Do you know that your SIM Card can be hijacked and owned by someone else? Your calls, text messages, and other services that require your SIM Card will then be accessed by the other person. This is known as SIM swapping.
Through this, many social media accounts have been hacked or compromised. Twitter CEO Jack Dorsey’s Twitter account was hacked when fraudsters gained control over his phone number and went on to tweet offensive messages. So how do you avoid this kind of scam? How do you prevent sim swapping? We’ll cover that in this guide. But first…
What is SIM Swapping?
This is when your SIM card and mobile identity is taken over by fraudsters with the purpose of manipulating your data for their gain. Normally, these fraudsters contact your network service provider to switch your phone number over to a SIM card they own. They do this so that they can easily complete the text-based two-factor authentication checks that protect your most sensitive accounts.
How to Know That Your Sim Has Been Swapped
- The most common indicator of a SIM Swap is if your SIM card is no longer active. When you completely lose service and can not send or receive calls or text messages.
- You may also receive a notification or text message saying that the SIM card for your number has been changed and that you should call customer care if you didn’t make the change.
Related Article: What is a SIM Card and How does it work?
How to Guard against Sim Swapping
- Use a PIN on your SIM card: Most mobile network service providers have an option for you to secure your SIM card with a PIN. Placing a layer of protection makes it hard for an attacker to compromise your SIM card.
- Opt for other Two-factor authentication methods: One danger of SIM swapping is that the attacker can now have access to all your accounts which enabled two-factor authentication by SMS. Opt for more secure methods like Google Authenticator.

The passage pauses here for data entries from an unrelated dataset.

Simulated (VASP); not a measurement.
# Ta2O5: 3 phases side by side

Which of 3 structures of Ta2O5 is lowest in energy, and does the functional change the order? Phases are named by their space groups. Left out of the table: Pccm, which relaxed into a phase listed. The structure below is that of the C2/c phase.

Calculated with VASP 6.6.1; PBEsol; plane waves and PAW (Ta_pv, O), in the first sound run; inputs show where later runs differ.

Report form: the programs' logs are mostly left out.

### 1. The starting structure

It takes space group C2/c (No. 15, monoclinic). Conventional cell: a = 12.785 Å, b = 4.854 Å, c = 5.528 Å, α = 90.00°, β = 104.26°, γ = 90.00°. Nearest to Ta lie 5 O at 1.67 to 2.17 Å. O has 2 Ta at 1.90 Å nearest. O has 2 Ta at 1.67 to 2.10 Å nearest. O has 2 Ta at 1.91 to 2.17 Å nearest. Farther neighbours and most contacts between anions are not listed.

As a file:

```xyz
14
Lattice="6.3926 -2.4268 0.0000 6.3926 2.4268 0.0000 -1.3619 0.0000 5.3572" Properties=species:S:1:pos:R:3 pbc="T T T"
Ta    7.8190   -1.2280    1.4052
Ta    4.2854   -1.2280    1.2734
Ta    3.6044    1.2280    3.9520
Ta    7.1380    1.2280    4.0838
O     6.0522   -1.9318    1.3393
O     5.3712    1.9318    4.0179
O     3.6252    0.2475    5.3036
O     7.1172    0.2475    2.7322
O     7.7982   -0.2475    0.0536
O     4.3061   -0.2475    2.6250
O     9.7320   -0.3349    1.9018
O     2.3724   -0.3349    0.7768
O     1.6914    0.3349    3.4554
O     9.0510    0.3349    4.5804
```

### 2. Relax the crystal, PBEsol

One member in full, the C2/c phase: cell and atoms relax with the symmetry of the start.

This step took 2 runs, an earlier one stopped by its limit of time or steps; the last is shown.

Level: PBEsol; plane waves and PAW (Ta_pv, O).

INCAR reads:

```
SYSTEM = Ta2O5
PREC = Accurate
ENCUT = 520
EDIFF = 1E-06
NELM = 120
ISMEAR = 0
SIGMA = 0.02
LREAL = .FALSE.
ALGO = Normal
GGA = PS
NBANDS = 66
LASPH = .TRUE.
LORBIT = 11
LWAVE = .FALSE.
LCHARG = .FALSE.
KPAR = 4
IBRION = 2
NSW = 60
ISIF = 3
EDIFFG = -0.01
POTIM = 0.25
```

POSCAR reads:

- Guard your private details jealously: Posting personal information like your telephone number online just simplifies the work of attackers by offering some information needed to carry out a SIM swap. In countries like Uganda, you need a National Identification Number (NIN) in order to register your SIM card. In case you carelessly post your NIN online, you are just making work for attackers easy.
- Be deliberate about your online behavior: Attackers use phishing emails and other ways to try and access your personal data. Be careful what information you give out online and what links you click.
What If Your Sim Card Has Been Swapped?
- Find a way to contact your cellular service care immediately and follow the steps on how to re-gain your mobile number.
- Report the case to police so that they can start criminal investigations but also so that you prevent your self from any trouble assuming your number has been used to commit crimes.
- Check your online accounts, bank accounts, and other accounts for any unauthorized charges or unusual behavior. If you see any, report them too.
For most of us, our cell phones are our go-to devices for many things such as communication, paying bills, among others. Protecting your SIM card against swapping goes a long way in guarding your information. Follow our guide above to prevent any potential SIM swapping scams.